At a recent legislative roundtable on natural gas exports, the chairman of the Senate Committee on Energy & Natural Resources, Oregon’s Ron Wyden, opened with a statement that left me scratching my head. The senator, who previously has expressed opposition to letting markets determine the appropriate levels of investment and trade in natural gas, said:
Safe, reliable energy has long been regarded strategically as vital to our national security. In my home state we are crazy in love with our blueberries, but we have never said that blueberries are a key part of America’s national security arsenal. So energy is different. In addition, right now the future of America’s natural gas is uniquely intertwined with America’s overall economic future. To make things and grow things in America, our country needs affordable energy. (emphasis mine)
I respectfully disagree with Chairman Wyden that when it comes to free trade, energy is different. It is not. Energy is fundamental to our economy, but that doesn’t make it independent of economics.
Energy certainly is more important than blueberries … or most any other commodity that is traded globally. It is more important in terms of national security and economic security. On that we all agree.
Responding equally to market forces
But those realities don’t change the fact that energy products are no different in how they respond to the basic and organic market forces of supply and demand.
Simply put, government efforts to manipulate oil and natural gas markets – in this case by limiting natural gas exports – will carry economic consequences.
Interventions in energy markets have been tried before for a host of reasons, including energy and economic security. They never help consumers. Consider:
- Price controls on oil and gasoline in the 1970s only exacerbated serious problems, leading to supply shortages that forced consumers to wait hours in long lines at filling stations.
- In 2001, price controls on retail electricity rates in California helped lead to rolling blackouts.

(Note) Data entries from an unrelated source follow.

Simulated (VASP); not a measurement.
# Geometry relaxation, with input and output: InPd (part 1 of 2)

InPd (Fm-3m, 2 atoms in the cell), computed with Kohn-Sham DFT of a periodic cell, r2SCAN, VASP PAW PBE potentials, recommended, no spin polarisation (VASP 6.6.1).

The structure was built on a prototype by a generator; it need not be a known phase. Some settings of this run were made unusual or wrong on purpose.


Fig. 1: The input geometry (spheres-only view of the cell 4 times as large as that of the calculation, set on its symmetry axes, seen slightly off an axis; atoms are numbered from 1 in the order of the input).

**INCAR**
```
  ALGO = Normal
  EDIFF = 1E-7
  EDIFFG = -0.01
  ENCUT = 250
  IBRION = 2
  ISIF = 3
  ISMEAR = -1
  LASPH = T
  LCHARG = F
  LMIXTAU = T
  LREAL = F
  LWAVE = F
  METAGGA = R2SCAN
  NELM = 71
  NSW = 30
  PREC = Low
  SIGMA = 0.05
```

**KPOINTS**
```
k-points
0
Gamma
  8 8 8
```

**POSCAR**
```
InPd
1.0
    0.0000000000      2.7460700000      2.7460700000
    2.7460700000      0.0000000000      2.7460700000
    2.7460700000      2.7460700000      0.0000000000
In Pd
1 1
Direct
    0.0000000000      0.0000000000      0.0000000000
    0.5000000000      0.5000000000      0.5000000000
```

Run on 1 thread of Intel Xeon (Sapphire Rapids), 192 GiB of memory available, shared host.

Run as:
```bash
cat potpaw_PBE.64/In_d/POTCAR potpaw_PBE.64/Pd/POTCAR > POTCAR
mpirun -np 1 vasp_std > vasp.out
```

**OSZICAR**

- More recently, Washington’s efforts to mandate the use of ethanol in the nation’s automotive fuel supply have created economic consequences and inefficiencies across the economy.
Exports serving strategic aims
Finally, I’ll point out that the numerous studies about the economy-wide benefits of American natural gas exports have taken into account the question of energy supplies and prices. They repeatedly have found that ample and growing natural gas supply is waiting for markets and that prices are unlikely to rise significantly with increased exports, thus demonstrating the readiness of markets to provide the reliable energy supplies Sen. Wyden aims to guarantee.
Those studies also highlight that exports will actually stimulate production of additional gas supplies, and in the process stimulate the economy with multi-billion-dollar investments, growth in GDP and revenues to governments and hundreds of thousands of new jobs.
Perhaps that’s why a strong majority of economists polled by the University of Chicago’s Booth School of Business recently agreed with the statement, “Restricting U.S. exports of liquefied natural gas would have adverse effects on the U.S. economy.”
And it hints at why former Secretary of State Hillary Clinton and former National Security Advisor Tom Donilon both have expounded recently on the national security benefits – to the United States and to its allies – of expanded global trade in all products, including energy.
Their advice is worth its weight in blueberries.